Monday, December 22, 2008

Christmas and New Year Wishes for Ghana: No More Open Gutters


For the past few weeks, this column has been dense. Mighty toes have been stepped on, pushing some soft buttons of society. So in the spirit of Christmas, and as is the tradition of this column, we break for a soft issue – gutters. Here are two gutter tales.

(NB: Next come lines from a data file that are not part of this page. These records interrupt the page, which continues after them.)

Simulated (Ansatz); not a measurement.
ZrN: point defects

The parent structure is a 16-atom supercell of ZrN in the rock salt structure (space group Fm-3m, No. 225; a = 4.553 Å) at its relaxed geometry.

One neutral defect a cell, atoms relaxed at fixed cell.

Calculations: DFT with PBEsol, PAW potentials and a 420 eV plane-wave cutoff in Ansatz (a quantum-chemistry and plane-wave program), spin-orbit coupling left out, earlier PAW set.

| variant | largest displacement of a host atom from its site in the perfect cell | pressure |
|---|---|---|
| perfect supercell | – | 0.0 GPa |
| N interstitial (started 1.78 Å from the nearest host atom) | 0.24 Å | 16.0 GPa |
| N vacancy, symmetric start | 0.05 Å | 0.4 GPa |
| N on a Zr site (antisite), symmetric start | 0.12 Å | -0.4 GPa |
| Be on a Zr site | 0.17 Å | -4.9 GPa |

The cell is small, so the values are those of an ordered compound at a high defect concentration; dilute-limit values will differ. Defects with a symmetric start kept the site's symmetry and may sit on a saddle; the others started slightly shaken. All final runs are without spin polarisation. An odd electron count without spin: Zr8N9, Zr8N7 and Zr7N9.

Man meets woman. Man and woman wait – for love to happen. Then, boom, it happens. In the early days of love, they hold hands to walk. He holds her hands delicately. Reason: she is delicate. She needs protection. When crossing a road, she is shepherded, lest she hurts herself. Is it happiness? Yes, it is nirvana. In our world of gutters, you need protection from gutters to get to nirvana. Your legs, my legs, our legs are in constant danger, with gutters staring threateningly. So man holds woman’s hands to cross the smallest of gutters. He says, “Darling, watch the gutter,” long after woman has crossed. Well, she is an experienced gutter-crosser. She knows the ways of gutters.

Then, time passes. Love grows dim. Rust sets in. Love fatigue looms. Love wanes. Hand holding ceases, left firmly in the distant past. Now, man and woman simply walk, crossing gutters on waned love’s journey. Baby gutters, grandfather gutters, mama gutters, uncle gutters, cousin gutters. Woman walks slowly, pained from many life’s ordeals. Then it happens. One day, man walks with woman. Man walks past hurriedly from woman. Woman trips, falls in gutter. Man continues to walk on. Then looks back and yells at woman, “You fool! Have you gone blind? Didn’t you see that big gutter?”

Man continues to walk away, into the gloomy distance – dulled antennae reigning supreme. Clueless! Woman drags her sore self out of gutter – mud and all. Woman continues walk, limping on, deeply hurt. She leaves remnants of love behind – in the gutter. A severe love body-blow has just occurred – a watershed moment with gutter as principal witness. Gutter is also the smoking gun.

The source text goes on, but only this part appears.